By CAROL COMEGNO
Courier-Post Staff
CAMDEN
Each year, hundreds of veterans who served on the battleship USS New Jersey gather for a reunion, but next year's reunion will have a special attraction close to all their hearts.
Former Navy and Marine crew members will be coming here for their annual convention to hold some of the festivities on the historic ship, now the centerpiece of the newly opened Battleship New Jersey Memorial and Museum on the Delaware River.
Richard Esser of Lorain, Ohio, president of Battleship New Jersey Veterans Inc., came to the Camden Waterfront this week with other officers in his group to begin working out the details.
Esser and other ex-crewmen are filled with anticipation about the event.
"This promises to be the largest gathering of crew members we have ever had. It's going to be very emotional," said Esser, a Korean War cook and machinist, who has followed the saga of the ship for years, as have many of the members.
He said he is hoping 700 to 800 will attend the reunion, planned for Sept. 13-16.
It has been 20 years since the group, now with 1,259 members, has been able to have an event on the ship. The last event was in 1981 when the ship was in Long Beach, Calif., being modernized to add missile and other weapon technology.
The New Jersey - the Navy's most decorated battleship with 19 campaign stars since World War II - is one of four Iowa-class ships that remain the most powerful, fastest and largest in the world. It sailed until 1991, languished in the naval reserve fleet for the next eight years and then was retired and donated as a museum.

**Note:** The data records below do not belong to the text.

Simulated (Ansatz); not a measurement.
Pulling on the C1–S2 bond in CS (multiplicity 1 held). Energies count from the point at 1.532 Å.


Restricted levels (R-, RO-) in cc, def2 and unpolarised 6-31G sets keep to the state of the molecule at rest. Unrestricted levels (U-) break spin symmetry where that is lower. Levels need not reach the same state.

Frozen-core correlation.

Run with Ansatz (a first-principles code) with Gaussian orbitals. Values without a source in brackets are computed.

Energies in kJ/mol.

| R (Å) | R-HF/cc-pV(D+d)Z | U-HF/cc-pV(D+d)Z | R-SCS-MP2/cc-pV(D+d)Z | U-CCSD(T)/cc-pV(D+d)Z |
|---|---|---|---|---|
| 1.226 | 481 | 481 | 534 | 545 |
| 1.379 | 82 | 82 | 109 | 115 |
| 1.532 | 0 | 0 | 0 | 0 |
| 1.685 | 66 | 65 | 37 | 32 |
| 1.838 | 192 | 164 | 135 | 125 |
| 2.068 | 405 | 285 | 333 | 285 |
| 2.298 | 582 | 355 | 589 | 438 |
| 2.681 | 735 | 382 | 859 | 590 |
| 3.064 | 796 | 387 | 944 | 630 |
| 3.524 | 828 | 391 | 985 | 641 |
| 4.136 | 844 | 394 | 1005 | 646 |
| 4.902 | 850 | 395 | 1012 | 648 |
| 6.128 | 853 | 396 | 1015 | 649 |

Esser, association treasurer Richard McDowell and vice president Fred Adams, both of Port Orange, Fla., were thrilled with the work done by the Home Port Alliance, the nonprofit group operating the ship museum. "Man, they cleaned it up beautiful," said Esser.
McDowell, also a Korean War veteran who did deck maintenance, was equally impressed with the new paint job and restoration work. "I give the ship's volunteers a lot of credit, but you can see there's always more work to be done," he said, lamenting the aging deck that has rotted in places. (It is targeted for replacement.)
They also loved the vista from the ship. "That is a great view of Philadelphia and (the Camden Waterfront)," said World War II veteran Adams, once a gunner and "deck ape," a seaman who swabs and cleans the decks.
Adams, who has circulatory problems and walks with a cane, had to rest several times while walking from the parking lot and around the Tweeter Center to the river promenade. He said the alliance should get a jitney.
Alliance Executive Director Thomas Seigenthaler said the group is refurbishing a small school bus that will be operational soon. He also said pier elevators will be installed before Jan. 1.
"We've been trying for two years to get the ship ready so they can come aboard. It's a perfect time. It's all cleaned up and we want to make it special for them," he said.